08 Dec 2016
By Wright Communications
The annual survey this year asked Kiwis who they thought would make the best and worst Santa, as well as what makes for the best and worst stocking fillers and when Christmas advertising should start and when you should stop believing in Father Christmas.
US President-elect Trump was a clear choice in the worst Santa category on 38%, ahead of Kanye West (13%), who has threatened to run for the US presidency in 2020, and New Zealand's own polarising media personality, Paul Henry, is in third place on 11%.
Colmar Brunton Account Manager Jessica Balbas says women clearly were much less keen than men on the idea of The Donald as Santa, with 47% of female respondents nominating him as the worst Santa compared to 28% of males.
She says while those results may not surprise anybody the choice for best Santa was a bit less predictable.

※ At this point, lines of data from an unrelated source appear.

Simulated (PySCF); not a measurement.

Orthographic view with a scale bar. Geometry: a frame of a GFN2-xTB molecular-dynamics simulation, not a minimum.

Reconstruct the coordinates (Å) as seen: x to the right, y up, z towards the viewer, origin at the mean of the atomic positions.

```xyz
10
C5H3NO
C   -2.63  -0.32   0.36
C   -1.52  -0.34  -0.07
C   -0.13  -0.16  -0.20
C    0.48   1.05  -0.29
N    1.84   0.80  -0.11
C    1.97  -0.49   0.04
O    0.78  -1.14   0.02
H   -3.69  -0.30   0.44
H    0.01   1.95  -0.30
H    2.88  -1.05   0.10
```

All Blacks record-breaking captain Richie McCaw, who has recently spent time helping out in the aftermath of the South Island earthquakes, could do no better than 4th place on 10%, with Prince Harry (11%) and George Clooney (13%) seen as more desirable in a Santa suit.
But the overall winner was Sir Ian McKellen with 25% of the vote.
"I guess when Kiwis think of Sir Ian they see him as Gandalf from the Lord of the Rings, complete with white hair and white beard, which makes him a natural fit," Ms Balbas says.
And when asked up to what age it is acceptable for children to believe in Santa, a solid two thirds of Kiwis said it was acceptable to believe at any age.
"I think kids these days have caught on to the 'if you continue to believe you will continue to receive' theory and are happy to play along well into their teens."
The Christmas survey also saw Kiwis come out against the recent trend of Christmas advertising launching earlier and earlier in the year.
A whopping 87% were in favour of restricting Christmas advertising to November and December.
When it comes to stocking fillers, the advice, based on the survey results, is stock up on lollies, chocolate, gift cards, books and magazines but avoid the likes of socks, undies and fruit.
"Clearly Christmas is still seen as a time for treats rather than prioritising the healthier 5+ a day ethos," Ms Balbas says.
A representative sample of 500 New Zealanders were surveyed and the survey has a maximum margin of error of + or - 4.4%.